* FY adj EPS 86.5 pence (company guidance 85.25 pence
* Revenue 5.86 bln stg (I/B/E/S poll 5.93 bln
* Expects continued sales and operating profit growth in 2012
* Shares down 2.4 percent
By Paul Sandle
LONDON, Feb 27 (Reuters) - Britain’s Pearson Plc reported a 12 percent jump in earnings, helped by demand for its education products in emerging markets, and forecast more growth in 2012 when digital revenue would overtake traditional publishing sales for the first time.
The owner of the world’s biggest education technology business, as well as the Financial Times and Penguin books, reported adjusted earnings per share of 86.5 pence for 2011, beating guidance it had raised in January.
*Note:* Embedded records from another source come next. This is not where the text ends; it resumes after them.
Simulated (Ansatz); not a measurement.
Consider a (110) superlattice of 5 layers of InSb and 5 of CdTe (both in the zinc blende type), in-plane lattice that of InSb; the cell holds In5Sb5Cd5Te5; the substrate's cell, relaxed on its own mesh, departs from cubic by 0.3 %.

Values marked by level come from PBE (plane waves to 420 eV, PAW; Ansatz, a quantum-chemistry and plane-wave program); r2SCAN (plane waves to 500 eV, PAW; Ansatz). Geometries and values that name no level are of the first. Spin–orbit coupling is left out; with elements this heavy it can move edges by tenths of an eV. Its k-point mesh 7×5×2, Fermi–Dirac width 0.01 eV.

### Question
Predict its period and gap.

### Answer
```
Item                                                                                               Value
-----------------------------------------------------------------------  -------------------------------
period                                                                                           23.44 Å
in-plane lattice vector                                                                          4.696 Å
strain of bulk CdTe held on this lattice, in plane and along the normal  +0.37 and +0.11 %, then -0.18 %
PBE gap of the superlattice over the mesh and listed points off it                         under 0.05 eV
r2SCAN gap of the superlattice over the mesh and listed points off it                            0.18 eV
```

Sales rose 6 percent at constant exchange rates to 5.86 billion pounds ($9.3 billion), light of market forecasts as textbook sales to U.S. schools came under pressure from tighter state budgets.
“Pearson expects to achieve continued sales and operating profit growth in 2012, in spite of tough trading conditions and rapid industry change,” the company said.
Chief Executive Majorie Scardino said Pearson would continue to invest in digital products and subscriptions, and in emerging markets, to counter challenging conditions in some Western economies.
“This year for the first time, we expect to generate more sales from digital and from services than we do from books and paper,” she told reporters on Monday.
Digital revenue, from services ranging from the FT on iPads to downloads of Kathryn Stockett’s “The Help” on Kindle ereaders, as well as from some 43 million student enrolled on learning programmes, reached 2 billion pounds in 2011, the company said.
Sales in developing markets, meanwhile, grew 24 percent to exceed 1 billion dollars for the first time. “Pearson now has substantial education businesses in Brazil, in China, in India and in Africa,” Scardino said.
The group had 1 billion pounds to spend on further deals, she said, with emerging markets top of the list, followed by vocational and professional services, including helping young people in Britain find a job.
International education and professional services are the fastest growing parts of Pearson, and there is longstanding speculation it will sell the Financial Times.
The newspaper accounts for about one-tenth of revenue and is exposed to advertising markets it said would remain weak in 2012, although a 29 percent rise in digital subscriptions to 267,000, about 44 percent of its circulation, was a highlight.
The speculation gained currency earlier this month when the Guardian reported that Thomson Reuters was interested in buying the newspaper, and Bloomberg had already flirted with a deal.
Pearson knocked back the rumour on Twitter on Feb. 9, and Scardino emphasised the point on Monday, although she stopped short of denying talks had taken place.
“The FT is not for sale, the FT is a very valuable part of Pearson, we are investing in it and we are very happy with it,” she said. “We do not share publicly who we talk to, all I’m saying is we are not selling the FT.”
Shares in Pearson, which have risen 20 percent in the last 12 months, outperforming the FTSE 100 index, fell 2.4 percent to 1,222 pence by 0936 GMT in a weaker market.
“Revenue trends continue to be tough for some areas of the business, but Pearson has nevertheless managed to eke out another beat vs expectations,” analysts at Citi said in a note.
Brokerage Liberum, meanwhile, said the North American education business, which produced 52 percent of profits and where sales fell 1 percent, faced significant pressures.
“With the stock trading at (a) 14.5 times 2012 price-earnings multiple, rising structural issues and doubts over Pearson’s view that digital can offset likely pricing pressure on higher education textbooks in particular, we remain cautious,” analyst Ian Whittaker said.
Pearson raised its dividend by 9 percent to 42 pence a share.